New dangers for the world after 80 years since the end of World War II in Europe

10:15 10.05.2025 •

Red Army soldiers at the walls of the fallen Reichstag in May 1945. Berlin.
Photo from the archives

The commemorations marking the 80th anniversary of the end of World War II in Europe are taking place amidst the resurgence of global war and fascism ‘The Defend Democracy Press’ stresses.

When the commanders-in-chief of the German armed forces ratified the surrender in Berlin on the night of May 8-9, 1945, the city lay in ruins. The German army had been decisively defeated. In the rubble, Allied soldiers uncovered evidence of the Nazis’ monstrous crimes against humanity.

Just days earlier, soldiers of the Red Army had liberated the Sachsenhausen concentration camp near Berlin and the Berlin-Plötzensee prison, where thousands of resistance fighters had been executed. The scenes they encountered were of unimaginable horror.

Between 70 and 85 million people perished in the Second World War, including up to 55 million civilians. The Nazis’ war of extermination claimed the lives of 27 million Soviet citizens, and 6 million Jews were systematically murdered in the Holocaust.

The war as a whole came to an end four months later, with Japan’s surrender following the atomic bombings of Hiroshima and Nagasaki by American imperialism.

The anniversary of “V-E Day” (Victory in Europe Day) is being commemorated under conditions of escalating global conflict. The world is not merely on the brink of world war — the initial stages have already begun. Current zones of conflict and flashpoints stretch from Europe to the Middle East and Asia—and even extend into the Arctic and outer space.

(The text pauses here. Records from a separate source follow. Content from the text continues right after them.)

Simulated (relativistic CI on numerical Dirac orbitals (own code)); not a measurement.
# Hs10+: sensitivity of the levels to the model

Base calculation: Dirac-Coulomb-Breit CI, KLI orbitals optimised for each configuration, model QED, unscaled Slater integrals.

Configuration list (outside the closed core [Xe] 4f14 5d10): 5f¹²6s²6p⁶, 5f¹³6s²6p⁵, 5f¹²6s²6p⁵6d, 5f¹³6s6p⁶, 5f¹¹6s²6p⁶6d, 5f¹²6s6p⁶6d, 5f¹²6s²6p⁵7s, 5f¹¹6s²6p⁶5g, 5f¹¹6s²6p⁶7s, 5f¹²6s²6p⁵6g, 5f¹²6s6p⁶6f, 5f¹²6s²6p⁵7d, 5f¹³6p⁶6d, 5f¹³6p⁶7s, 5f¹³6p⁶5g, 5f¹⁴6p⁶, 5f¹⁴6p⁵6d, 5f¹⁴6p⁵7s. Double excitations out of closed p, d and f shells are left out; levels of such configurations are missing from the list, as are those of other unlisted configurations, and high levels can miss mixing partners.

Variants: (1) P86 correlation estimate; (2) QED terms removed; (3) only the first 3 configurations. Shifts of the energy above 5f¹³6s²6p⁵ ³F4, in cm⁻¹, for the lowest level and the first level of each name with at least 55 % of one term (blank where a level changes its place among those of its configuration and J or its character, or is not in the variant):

In Ukraine, the United States and European powers are waging the largest land war in Europe since World War II, aimed at weakening and dismembering Russia. With Trump’s return to power, the European powers are openly debating the direct deployment of ground troops into Ukraine, a move that threatens to escalate the proxy war into a full-scale European conflagration.

In recent days, military clashes between India and Pakistan have sharply escalated, with Indian forces carrying out strikes on targets in Kashmir and deep inside Pakistan on Wednesday. These developments threaten to trigger a full-scale war between the two nuclear-armed states, with potentially catastrophic consequences for the region and the world.

Behind the escalating conflict in South Asia lies the broader military buildup by US imperialism against China, with Taiwan as the central flashpoint. Joint military exercises with Japan, South Korea and the Philippines, combined with expanded arms shipments to Taipei, are part of Washington’s strategy to encircle China militarily.

The United States has increasingly threatened war with China over Taiwan not as a possibility but as an inevitability. James Stavridis, former NATO supreme allied commander, recently warned, “I never felt we were as close to an actual shooting war with Beijing as we are today.”

The Trump administration, which has declared a global trade war on China as a central pillar of its agenda, is actively preparing for a “hot war” with the world’s most populous country. China’s gross domestic product has already surpassed that of the United States when measured by purchasing power parity, intensifying the strategic fears of the American ruling class.

Trump’s plan to annex Canada, Greenland, the Panama Canal and Gaza as American territories must be understood within this context. These regions encompass strategic global trade chokepoints — the Panama Canal, the Red Sea and Gulf of Hormuz and the Northern Sea Route — and their seizure is part of a broader strategy to enforce American imperialist hegemony.

Eighty years after the exposure of the Nazi regime’s crimes, the most horrific atrocities associated with fascism are being normalized once again. This is clear above all in the Gaza genocide, which is part of an escalating war throughout the region. The imperialist powers — having pledged to forge a “new Middle East” under their domination — are not only complicit in but are overseeing the genocidal campaign by the Israeli state against the Palestinian people.

According to official figures, more than 50,000 Palestinians have been killed since October 7, 2023, though the true death toll is likely nearing 100,000. Gaza has been systematically starved, with no food, water or fuel allowed to enter for over two months. At least 10,000 people are suffering from acute malnutrition.

The escalating global war is being spearheaded by American imperialism, now under the direction of Trump, but every imperialist power is rapidly rearming. Global military spending surged to $2.7 trillion last year, the highest level ever recorded since figures began in 1988.

Among the largest percentage increases in military spending came from Germany and Japan. Germany’s military expenditure surged to $88.5 billion in 2024, making it the fourth-largest in the world and the highest in Europe. This is a 28 percent increase from 2023 and an 89 percent increase since 2015.

The new German government, supported by all parties in parliament, is led by Friedrich Merz. It is now preparing to drive military spending to astronomical heights. A €500 billion special fund has been earmarked to make Germany’s infrastructure fit for war.

Japan increased its military spending by 21 percent in 2024, allocating the highest share of national expenditure to the military since 1958.

The feverish rearmament by the imperialist powers is being carried out under the banner of “national defense.” But behind this slogan lie the brutal interests of capitalist ruling classes confronting irreconcilable contradictions.

The contradictions of capitalism that gave rise to the Second World War were not resolved by the defeat of Nazi Germany. Though the post-war dominance of American imperialism temporarily suppressed direct conflict between the great powers, this unstable equilibrium began to unravel in the 1970s.

When large parts of the globe became accessible once again to capital with the dissolution of the Soviet Union, the old conflicts came to a head and have now assumed a new quality. These are the same contradictions that led to the two world wars.